BEIJING: Observers have expressed high hopes for China's role in helping Iran reinvigorate its economy, which has been weakened by three decades of international sanctions, People’s Daily reported on Monday.

President Xi Jinping and his Iranian counterpart Hassan Rouhani agreed to upgrade their countries' two-way relationship to a comprehensive strategic partnership during talks in Tehran on Saturday.

Iran was the final stop on Xi's three-nation Middle East trip, with the president arriving back in Beijing on Sunday. It was the first visit to the country by a Chinese leader for 14 years.

The talks on Saturday were followed by the signing of a memorandum of understanding on production capacity, minerals and investment cooperation, as well as an agreement to jointly build the Belt and Road Initiative, a trans-Eurasia strategy to boost trade and connectivity.
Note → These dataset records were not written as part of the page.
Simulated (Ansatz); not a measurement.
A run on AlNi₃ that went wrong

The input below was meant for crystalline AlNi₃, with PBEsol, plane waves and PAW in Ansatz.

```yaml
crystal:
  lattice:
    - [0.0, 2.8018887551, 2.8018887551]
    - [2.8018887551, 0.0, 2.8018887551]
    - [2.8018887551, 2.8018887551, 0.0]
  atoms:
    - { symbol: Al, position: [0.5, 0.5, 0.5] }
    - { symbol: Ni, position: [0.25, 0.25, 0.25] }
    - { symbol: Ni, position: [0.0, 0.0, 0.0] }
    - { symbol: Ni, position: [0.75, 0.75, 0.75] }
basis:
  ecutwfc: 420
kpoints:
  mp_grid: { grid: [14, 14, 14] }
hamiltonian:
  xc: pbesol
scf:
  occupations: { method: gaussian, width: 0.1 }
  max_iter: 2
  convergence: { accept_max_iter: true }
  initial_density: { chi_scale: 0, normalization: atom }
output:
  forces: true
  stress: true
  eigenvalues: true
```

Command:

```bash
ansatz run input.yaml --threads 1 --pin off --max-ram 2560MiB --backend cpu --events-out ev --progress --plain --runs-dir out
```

Other aspects covered by the documents include finance, communications, culture, science and technology, and climate change.

Xi said the nations had enjoyed friendly exchanges and sincere cooperation for as many as 2,000 years thanks to the Silk Road. He said China hopes the Iran nuclear deal — the Joint Comprehensive Plan of Action — can be implemented smoothly.

Rouhani said the Chinese president was the first foreign leader to visit his country after the action plan was secured, which "mirrors the level" of the friendly ties. "Iran values China's role in international affairs, and we remember China's longtime support and help," he said.

After the lifting of the sanctions on Iran, Wu Bingbing, a professor of Middle East studies at Peking University, has predicted "there will be a surge of economic demand". He said: "Iran now needs all-out, full-flung infrastructure construction, and it needs to restore its crude oil production capacity. There is a lack of investment in its energy sectors, including the gas sector."

The agreements signed in Tehran will "help rebuild the energy sector infrastructure and further boost Iran's exports", Wu said.

A joint statement issued after the presidential talks in Tehran said China and Iran had agreed to set up an annual meeting mechanism for their foreign ministers.

The statement also said China supports Iran's application for full membership of the Shanghai Cooperation Organization. Iran is one of six observer nations of the SCO, which was founded in 2001. The six full members are China, Kazakhstan, Kyrgyzstan, Russia, Tajikistan and Uzbekistan.

Pang Sen, the Chinese ambassador to Iran, said Iran is an important hub along the Belt and Road routes because it is close to the Strait of Hormuz, a key shipping channel, and the port at Bandar Abbas, one of the largest in the Gulf region.

Hua Liming, a former Chinese ambassador to Iran and now a researcher at the China Institute of International Studies, said Iran "made a great, proactive response" to the Chinese-proposed initiative and that the nations' friendship "has survived tests" since diplomatic relations were established in 1971.

Many Chinese enterprises "have for a long time been investing and operating in Iran", which has laid a foundation for collaboration, he said.

China has been Iran's largest trading partner for seven consecutive years and is Iran's largest crude oil market. Annual bilateral trade reached a record $51.8 billion in 2014.